CHARLESTON - Gov. Joe Manchin is asking the West Virginia Legislature to revisit some of his bills that stalled during the 60-day regular session.
The governor announced Monday that he will ask lawmakers to reconsider at least three bills, one to provide additional in-school, after-school, or summer school instruction to third and eighth graders who are behind, another to make it easier to develop mountaintop removal sites and a third to give a tax credit to high-tech companies relocating to the state.
The Legislature is returning to Charleston May 26 to complete next year's budget.
Gov. Joe Manchin
Among the Manchin initiatives that could be revisited was a bill to give schools flexibility in meeting the requirement for 180 days of classroom instruction. The House and Senate could not agree on a way to do that and the bill stalled.
Delegate Dan Poling, D-Wood, said he expects most or all of the bills the governor will ask lawmakers to revisit will be those concerning economic development and education.
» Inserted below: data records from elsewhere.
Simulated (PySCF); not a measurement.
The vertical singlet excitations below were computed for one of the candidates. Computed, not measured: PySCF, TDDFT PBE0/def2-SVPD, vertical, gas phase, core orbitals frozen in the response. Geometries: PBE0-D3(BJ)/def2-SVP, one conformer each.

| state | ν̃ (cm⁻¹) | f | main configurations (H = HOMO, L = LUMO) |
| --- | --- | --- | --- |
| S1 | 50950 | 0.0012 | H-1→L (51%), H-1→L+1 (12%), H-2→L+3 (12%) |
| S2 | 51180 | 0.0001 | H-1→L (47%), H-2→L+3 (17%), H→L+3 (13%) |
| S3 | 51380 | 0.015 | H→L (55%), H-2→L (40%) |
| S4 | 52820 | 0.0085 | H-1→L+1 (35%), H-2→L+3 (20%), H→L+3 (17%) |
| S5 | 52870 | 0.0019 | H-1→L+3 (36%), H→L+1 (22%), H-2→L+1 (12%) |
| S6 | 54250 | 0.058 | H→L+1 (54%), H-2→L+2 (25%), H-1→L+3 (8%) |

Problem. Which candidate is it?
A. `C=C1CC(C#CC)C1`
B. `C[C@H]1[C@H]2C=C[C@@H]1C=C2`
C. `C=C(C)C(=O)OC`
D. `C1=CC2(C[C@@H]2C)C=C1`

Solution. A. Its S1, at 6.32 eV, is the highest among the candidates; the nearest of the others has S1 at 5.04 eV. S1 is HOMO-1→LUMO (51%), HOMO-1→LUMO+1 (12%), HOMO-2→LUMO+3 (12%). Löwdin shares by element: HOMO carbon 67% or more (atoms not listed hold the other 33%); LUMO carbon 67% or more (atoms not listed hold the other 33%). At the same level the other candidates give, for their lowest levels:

"I don't think we'll see the school calendar bill, I don't think we'll see bills for alcohol sales on Sunday or any health bills. I think education and economic development is all we'll see. From what I hear, we're a couple hundred million (dollars) short of where we started on the budget. When you look to try to cut a couple hundred million from the budget, it's hard and anything you do costs money," he said.
Delegate Mitch Carmichael, R-Jackson, said he didn't think any of those three bills to be reviewed will meet any major opposition.
"I know I want all those bills, they all three are good bills.On the summer school bill, there is an intensive evaluation at third and eighth grade where you have to make adequate progress. I remember when I saw that bill in finance (committee), I remember thinking 'gosh, I thought it was that way at every grade level, if you don't pass, you have to go to summer school and that kind of stuff," Carmichael said.
Carmichael said the mountaintop-removal-site bill could draw some fire from environmental groups.
"It might see some opposition from environmental groups, although I don't know for the life of me what they'd find wrong with it. The coal bill lets mountaintop removal sites be developed, so we can put windmills or other renewable energy on surfaces previously mined without going through a bunch of special permits," he said.
Carmichael said the Legislature does not necessarily have to be called to special session to revisit those bills.
"What's interesting is that the Legislature extended ourselves, so we can take up any of those bills without the governor calling us into special session," he said.
Another failed executive request was a bill to allow a merit-based system for teacher hiring and promotion.
Carmichael said he would like to see that bill have another chance.
"The merit-based teacher-hiring bill gives authorities more weight in merit selection instead of just going by seniority and I'm a thousand percent in favor of that," he said.
Poling said while he has qualms about mountaintop removal, reclamation is another matter.
"Strip mining itself is a hot topic, it's a tough issue and when you look at all sides, everybody has a valid point. You need to get coal out to sell, it's critical to our economy and if you close a strip mine down, you put people out of work, but at the same time, you spoil the beauty of West Virginia and our tourism. I wish I had the answer, but when we're talking about reclaiming one, anything you can do to spur economic development is a good thing and in a lot of places, that's the only flat land they have. You're taking the devil there and turning it into something good," he said.